Hundreds of police officers, both local and from afar, as well as firefighters, civic leaders and friends, turned out to say farewell to the Sandy chief. Dawson, 56, died in a motorcycle accident July 2.

The service was held in the Jordan High School auditorium filled with uniformed officers and civilians. Those who couldn't be in the auditorium observed the service in an overflow area in another room.

"We are celebrating a great life," said Sandy Mayor Tom Dolan, one of Dawson's many friends. "I know beyond a doubt where Sam is today. He is in Paradise."

Dolan said he didn't realize how much he had lost — how much everyone had lost — until the day after the accident. "I hadn't lost a friend. I had lost a brother."

Although the mood was solemn and many shed tears, laughter often punctuated the service as speakers recalled Dawson's wit and sense of fun. At one point, Dolan asked the audience to gaze at the picture of Dawson on the printed funeral program. "That's the face that convinced me to buy a golf club membership instead of remodeling my wife's kitchen," Dolan said as the audience chuckled.

One speaker after another recalled how devoted Dawson was to the community, to his police officers and most of all, to his family. "He would always say, 'The reason for my success is because of my perfect family,' " recalled West Jordan Police Chief Kenneth McGuire.

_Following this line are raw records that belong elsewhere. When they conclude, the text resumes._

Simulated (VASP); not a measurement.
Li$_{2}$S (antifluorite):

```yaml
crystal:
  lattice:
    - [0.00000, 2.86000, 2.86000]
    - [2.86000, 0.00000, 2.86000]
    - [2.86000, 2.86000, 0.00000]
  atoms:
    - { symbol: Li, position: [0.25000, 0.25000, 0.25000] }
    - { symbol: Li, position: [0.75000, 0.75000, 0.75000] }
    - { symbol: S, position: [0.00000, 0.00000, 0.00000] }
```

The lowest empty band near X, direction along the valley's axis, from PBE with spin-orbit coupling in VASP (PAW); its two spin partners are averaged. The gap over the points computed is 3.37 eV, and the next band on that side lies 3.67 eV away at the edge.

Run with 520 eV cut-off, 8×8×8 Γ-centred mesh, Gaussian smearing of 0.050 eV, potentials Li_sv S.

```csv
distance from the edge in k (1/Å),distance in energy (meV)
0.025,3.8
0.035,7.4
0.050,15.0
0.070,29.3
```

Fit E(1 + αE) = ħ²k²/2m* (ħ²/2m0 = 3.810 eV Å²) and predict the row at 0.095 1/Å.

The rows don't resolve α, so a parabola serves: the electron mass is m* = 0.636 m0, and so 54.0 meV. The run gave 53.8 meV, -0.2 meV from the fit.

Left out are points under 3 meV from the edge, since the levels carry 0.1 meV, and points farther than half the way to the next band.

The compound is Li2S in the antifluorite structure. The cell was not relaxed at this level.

McGuire also praised Dawson's "servant-leadership style" that McGuire said begins with a desire to serve that evolves into effective leadership — a contrast to those who jump into top positions because they lust for power. McGuire also remembered how Dawson would let others get the attention and praise for a new idea even if it was Dawson's.

Bob Wright, Snow College chief of police who formerly worked with Dawson, recalled how hard it was to leave Sandy and his boss. But when Wright decided to take the new job, Dawson was supportive. "What was first in his mind was what was best for me, not for him. He was unselfish," Wright said.

Wright quoted Matthew 5:16: "Let your light so shine before men, that they may see your good works and glorify your Father which is in heaven."

"Chief Sam Dawson let his light so shine, and we all have been affected by his light and his example," Wright said. "Brothers and sisters, we can keep Sam's light lit by how we live and how we treat others."

Richard J. Bergan, Sandy's director of animal services and a longtime friend, outlined Dawson's life and listed his many professional accomplishments.

Dawson worked hard on a 20-year retirement program for police, strove to establish a protocol for handling officer-involved shootings, and worked to create a program involving spouses of police who have been involved in some serious incident.

Bergan recalled the early years when the two of them were patrol officers with the Salt Lake County Sheriff's Office. Even then, Dawson displayed a gift for diplomacy, the ability to establish a rapport with people, and his respect for citizens' rights as well as strong loyalty to fellow officers.

Dawson also was eminently pragmatic. "If you knew Sam, if there was a problem, he'd fix it or get it fixed," Bergan said.

Dawson was the first of two Utah police chiefs to die this week. Roosevelt Police Chief Cecil Gurr was killed Friday night in the line of duty.